The Islamist group that is now in charge of the war-torn country has given some women the opportunity to interview their leaders. It has also allowed limited protests and vowed that women will be able to pursue an education, but an activist says it is no more than a ruse.
In mid-August, when the Taliban, an Islamist movement condemned as a terrorist organisation by a number of international players, seized control of Afghanistan, they rushed to assure people not to worry.
They vowed not to take revenge against loyalists of the previous government that had failed to flee the country. They promised media freedom and stressed that women would be able to keep their rights.
Fear, Concern and Uncertainty
But Maryam, a women’s rights activist from Kabul, whose real name cannot be disclosed for security reasons, says she feels “fear, concern and uncertainty of what’s yet to come”.

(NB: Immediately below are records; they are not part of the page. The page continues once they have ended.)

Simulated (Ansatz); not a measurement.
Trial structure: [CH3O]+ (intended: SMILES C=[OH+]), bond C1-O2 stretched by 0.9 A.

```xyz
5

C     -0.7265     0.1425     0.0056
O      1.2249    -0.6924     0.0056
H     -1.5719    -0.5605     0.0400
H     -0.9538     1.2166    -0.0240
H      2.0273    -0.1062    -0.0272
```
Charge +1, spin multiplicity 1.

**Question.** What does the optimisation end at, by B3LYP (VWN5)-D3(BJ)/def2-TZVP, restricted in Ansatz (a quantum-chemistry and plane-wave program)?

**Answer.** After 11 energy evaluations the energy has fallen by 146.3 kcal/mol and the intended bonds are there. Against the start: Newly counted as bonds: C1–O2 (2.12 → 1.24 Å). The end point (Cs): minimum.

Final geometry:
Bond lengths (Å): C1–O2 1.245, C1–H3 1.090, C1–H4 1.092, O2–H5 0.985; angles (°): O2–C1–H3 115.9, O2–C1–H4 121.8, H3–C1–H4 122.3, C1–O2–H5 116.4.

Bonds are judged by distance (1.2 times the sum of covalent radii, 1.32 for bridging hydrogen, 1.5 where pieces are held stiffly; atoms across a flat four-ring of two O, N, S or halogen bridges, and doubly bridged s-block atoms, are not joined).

Maryam and many other Afghan women have good reason to worry. During their first stint ruling Afghanistan back in the late 1990s, the Taliban applied strict Sharia law, implemented segregation, banned women from studying, imposed a dress code and executed those who dared to breach their norms.
When they were overthrown, and Hamid Karzai became president in 2002, Afghan women were given rights and freedoms. They were allowed to participate in socio-economic life, they were able to express themselves, and were even permitted to remove their headscarves, something that couldn’t have been done during…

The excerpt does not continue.